Annal: 1987 National Book Critics Circle Award for Fiction

Results of the National Book Critics Circle Award in the year 1987.

Book:The Counterlife

The Counterlife

Philip Roth

The Counterlife is about people enacting their dreams of renewal and escape, some of them going so far as to risk their lives to alter seemingly irreversible destinies. Wherever they may find themselves, the characters of The Counterlife are tempted unceasingly by the prospect of an alternative existence that can reverse their fate.

Illuminating these lives in transition and guiding us through the book’s evocative landscapes, familiar and foreign, is the miind of the novelist Nathan Zuckerman. His is the skeptical, enveloping intelligence that calculates the price that’s paid in the struggle to change personal fortune and reshape history, whether in a dentist’s office in suburban New Jersey, or in a tradition-bound English Village in Gloucestershire, or in a church in London’s West End, or in a tiny desert settlement in Israel’s occupied West Bank.

Book:The Age of Grief

The Age of Grief: A Novella and Stories

Jane Smiley

The luminous novella and stories in The Age of Grief explore the vicissitudes of love, friendship, and marriage with all the compassion and insight that have come to be expected from Jane Smiley, the Pulitzer Prize—winning author of A Thousand Acres.

In “The Pleasure of Her Company,” a lonely, single woman befriends the married couple next door, hoping to learn the secret of their happiness. In “Long Distance,” a man finds himself relieved of the obligation to continue an affair that is no longer compelling to him, only to be waylaid by the guilt he feels at his easy escape. And in the incandescently wise and moving title novella, a dentist, aware that his wife has fallen in love with someone else, must comfort her when she is spurned, while maintaining the secret of his own complicated sorrow.

Beautifully written, with a wry intelligence and a lively comic touch, The Age of Grief captures moments of great intimacy with grace, clarity, and indelible emotional power.

Book:Beloved (Toni Morrison)

Beloved

Toni Morrison

At the center of Toni Morrison’s fifth novel is an almost unspeakable act of horror and heroism: a woman brutally kills her infant daughter rather than allow her to be enslaved. The woman is Sethe, and the novel traces her journey from slavery to freedom during and immediately following the Civil War.

Woven into this circular, mesmerizing narrative are the horrible truths of Sethe’s past: the incredible cruelties she endured as a slave, and the hardships she suffered in her journey north to freedom. Just as Sethe finds the past too painful to remember, and the future just “a matter of keeping the past at bay,” her story is almost too painful to read. Yet Morrison manages to imbue the wreckage of her characters’ lives with compassion, humanity, and humor.
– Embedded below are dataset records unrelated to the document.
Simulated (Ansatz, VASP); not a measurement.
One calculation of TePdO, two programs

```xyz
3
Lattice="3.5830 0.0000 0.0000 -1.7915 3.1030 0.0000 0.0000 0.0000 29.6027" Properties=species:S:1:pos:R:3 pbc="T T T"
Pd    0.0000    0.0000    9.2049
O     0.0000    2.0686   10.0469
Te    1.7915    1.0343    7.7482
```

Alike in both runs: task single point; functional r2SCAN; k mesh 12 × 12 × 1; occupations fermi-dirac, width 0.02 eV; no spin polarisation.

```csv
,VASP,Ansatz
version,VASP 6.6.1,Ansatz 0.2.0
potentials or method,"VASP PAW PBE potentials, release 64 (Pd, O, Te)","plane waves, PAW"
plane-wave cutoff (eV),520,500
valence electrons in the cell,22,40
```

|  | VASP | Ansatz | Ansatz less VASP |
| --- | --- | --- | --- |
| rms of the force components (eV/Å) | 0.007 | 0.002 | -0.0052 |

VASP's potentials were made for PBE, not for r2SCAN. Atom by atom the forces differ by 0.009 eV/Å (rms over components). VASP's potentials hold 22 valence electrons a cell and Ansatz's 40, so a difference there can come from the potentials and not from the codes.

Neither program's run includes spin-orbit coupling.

Part ghost story, part history lesson, part folk tale, Beloved finds beauty in the unbearable, and lets us all see the enduring promise of hope that lies in anyone’s future.

Book:The Bonfire of the Vanities

The Bonfire of the Vanities

Tom Wolfe

Tom Wolfe’s modern American satire tells the story of Sherman McCoy, a Wall Street “Master of the Universe” who has it all—a Park Avenue apartment, a job that brings wealth, power and prestige, a beautiful wife, an even more beautiful mistress.

Suddenly, one wrong turn makes it all go wrong, and Sherman spirals downward in a sudden fall from grace that sucks him into the ravenous heart of a New York City gone mad during the go-go, racially turbulent, socially hilarious 1980s.

Book:Crossing to Safety

Crossing to Safety

Wallace Stegner

Called a “magnificently crafted story…brimming with wisdom” by Howard Frank Mosher in The Washington Post Book World, Crossing to Safety has, since its publication in 1987, established itself as one of the greatest and most cherished American novels of the twentieth century. Tracing the lives, loves, and aspirations of two couples who move between Vermont and Wisconsin, it is a work of quiet majesty, deep compassion, and powerful insight into the alchemy of friendship and marriage.